|"A man is rich in proportion to the number of things |
he can agree to let alone." - H.D. Thoreau, Image by M. Thompson
Be inspired by this amazing feat of simplicity that took place 150 years ago in a tiny house in the woods of eastern USA - a house that was smaller than most people's garages today.
Increasingly, people are looking for more gentle ways of living as an alternative to unsustainable modes of production and consumption, and many of them turn to the writings of author, environmentalist, and social critic, Henry David Thoreau.
In 1845 Thoreau built his home and monument to simplicity next to Walden Pond near Concord, Massachusetts. He used found and recycled materials to keep costs down, and reduce his environmental impact.
To build a replica of his cost-cutting cabin today would only cost about $3000, if you could find a neighborhood willing to accept a home so... sensible. His 150 square foot house would have to be at least 10 times larger to meet the minimum size requirements of today's residential developments where size definitely matters.
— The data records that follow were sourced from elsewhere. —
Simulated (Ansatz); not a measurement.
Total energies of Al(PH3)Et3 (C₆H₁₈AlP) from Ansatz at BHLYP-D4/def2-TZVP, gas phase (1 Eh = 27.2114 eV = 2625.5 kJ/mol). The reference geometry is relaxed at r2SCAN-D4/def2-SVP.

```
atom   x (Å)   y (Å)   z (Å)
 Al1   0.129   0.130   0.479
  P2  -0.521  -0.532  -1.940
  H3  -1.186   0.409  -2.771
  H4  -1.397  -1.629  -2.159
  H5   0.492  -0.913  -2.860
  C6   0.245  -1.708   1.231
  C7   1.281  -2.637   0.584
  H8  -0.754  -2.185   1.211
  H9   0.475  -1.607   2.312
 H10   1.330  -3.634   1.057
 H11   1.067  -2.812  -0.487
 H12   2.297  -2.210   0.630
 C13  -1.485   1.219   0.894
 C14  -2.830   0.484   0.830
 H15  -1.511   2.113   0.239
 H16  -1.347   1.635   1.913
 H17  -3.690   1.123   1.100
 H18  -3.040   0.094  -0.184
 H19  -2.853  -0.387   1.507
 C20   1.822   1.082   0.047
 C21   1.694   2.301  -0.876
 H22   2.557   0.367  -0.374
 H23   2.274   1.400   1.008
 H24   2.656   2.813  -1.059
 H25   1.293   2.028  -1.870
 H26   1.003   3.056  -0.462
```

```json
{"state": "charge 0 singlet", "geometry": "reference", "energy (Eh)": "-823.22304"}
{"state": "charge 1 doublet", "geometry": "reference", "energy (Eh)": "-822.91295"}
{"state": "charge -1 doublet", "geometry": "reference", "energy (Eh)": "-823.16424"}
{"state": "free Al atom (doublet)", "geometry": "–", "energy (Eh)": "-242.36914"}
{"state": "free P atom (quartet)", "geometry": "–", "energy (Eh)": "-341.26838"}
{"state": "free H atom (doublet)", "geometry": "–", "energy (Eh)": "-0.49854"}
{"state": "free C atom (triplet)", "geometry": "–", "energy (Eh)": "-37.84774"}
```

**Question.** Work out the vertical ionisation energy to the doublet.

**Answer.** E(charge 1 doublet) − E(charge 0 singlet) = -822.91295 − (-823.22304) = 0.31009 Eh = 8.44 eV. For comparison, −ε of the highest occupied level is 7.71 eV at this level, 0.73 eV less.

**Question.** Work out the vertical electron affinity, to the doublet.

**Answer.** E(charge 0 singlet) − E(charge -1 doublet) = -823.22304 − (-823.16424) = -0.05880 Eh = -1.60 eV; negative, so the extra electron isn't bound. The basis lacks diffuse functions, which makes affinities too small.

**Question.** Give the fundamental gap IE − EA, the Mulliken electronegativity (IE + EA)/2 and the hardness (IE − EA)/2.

|Thoreau's 150 sq. ft. cabin was built by hand from found|
and reclaimed materials
Thoreau's minimal approach did not end when his house was done. He stocked his home with the same eye to keeping his life as simple and carefree as possible, and only kept what added to his basic life, and no more.
Thoreau considered many wealthy people to be little more than the janitors of their possessions, for when did they actually have time to enjoy them? Henry David treasured relationships, nature, and freedom over possessions.
Because he kept his possessions to a minimum, and did without extras like coffee, tea, milk, and meat, Thoreau could choose to work less.
The ideal work schedule for a week on Walden Pond was one day of work, and six days of leisure. He wrote, “The order of things should be somewhat reversed – the seventh should be a man’s day of toil…and the other six his Sabbath…”. This radical plan would amount to six weeks of work per year, a schedule most people would find sufficiently relaxing.
Thoreau's amazing feats of simplicity model for us a way of living that minimizes environmental damage, and maximizes personal freedom, responsibility, and enjoyment.
“Most of the luxuries, and many of the so-called comforts of life," he warned, "are not only not indispensable but positive hindrances to the elevation of mankind.”
|The spartan interior of Thoreau's cabin - all you need.|
"Live simply. Be free." is the lesson Thoreau shares with us in his amazing feats of simplicity.